As the Tour Down Under really began to hot up, so did the weather. With temperatures predicted to exceed forty degrees celsius, the race organisers made the decision to shorten stage 3 of the race to a little more than 120km under the UCI’s Extreme Weather Protocol. While the stage would be reduced, this just meant the riders had to fit all the excitement into a shorter day. The BORA-hansgrohe riders worked hard to bring UCI World Champion, Peter Sagan, into position, who pushed through a tight finale to take fifth position in the sprint, while Jay McCarthy took every opportunity to find seconds in the GC race.

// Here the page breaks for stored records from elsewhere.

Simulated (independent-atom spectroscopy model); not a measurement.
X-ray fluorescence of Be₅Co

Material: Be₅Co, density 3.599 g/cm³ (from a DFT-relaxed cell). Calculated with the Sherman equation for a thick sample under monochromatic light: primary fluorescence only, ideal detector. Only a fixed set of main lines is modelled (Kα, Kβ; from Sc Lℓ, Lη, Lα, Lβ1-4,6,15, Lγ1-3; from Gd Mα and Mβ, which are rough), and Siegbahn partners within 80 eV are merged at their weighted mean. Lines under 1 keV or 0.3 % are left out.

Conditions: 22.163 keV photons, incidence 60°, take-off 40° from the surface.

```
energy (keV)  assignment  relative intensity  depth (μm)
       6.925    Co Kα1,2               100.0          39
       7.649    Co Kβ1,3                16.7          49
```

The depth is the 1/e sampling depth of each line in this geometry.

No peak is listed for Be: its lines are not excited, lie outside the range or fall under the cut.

Making the safety of the riders their top priority, the race’s organisers made the decision to shorten the distance of today’s stage due to concerns about the heat. While the race would still start in Glenelg and finish in Victor Harbor, the stage would make just one pass of the final circuit, as opposed to the scheduled three. The now 120.5km stage would still challenge riders though – not only because of the heat. High winds would batter riders, and the day’s categorised climb, Pennys Hill Road, would feel like hitting a wall, with its 7.6% gradient. A flat finish meant the sprinters would again be battling it out – if they hadn’t suffered too much from the stage’s demands.
The Team Tactics
When there’s a possible sprint on the cards, all eyes turn to the UCI World Champion, Peter Sagan, and while the flat finale meant there was every chance the Slovak rider would be aiming to contest the win, with the race nearing its halfway point, the race for the GC was well and truly on as well. The Australian, Jay McCarthy, would be looking to strengthen his position in the overall standings, having started the day in fourth spot and with some tough stages to come.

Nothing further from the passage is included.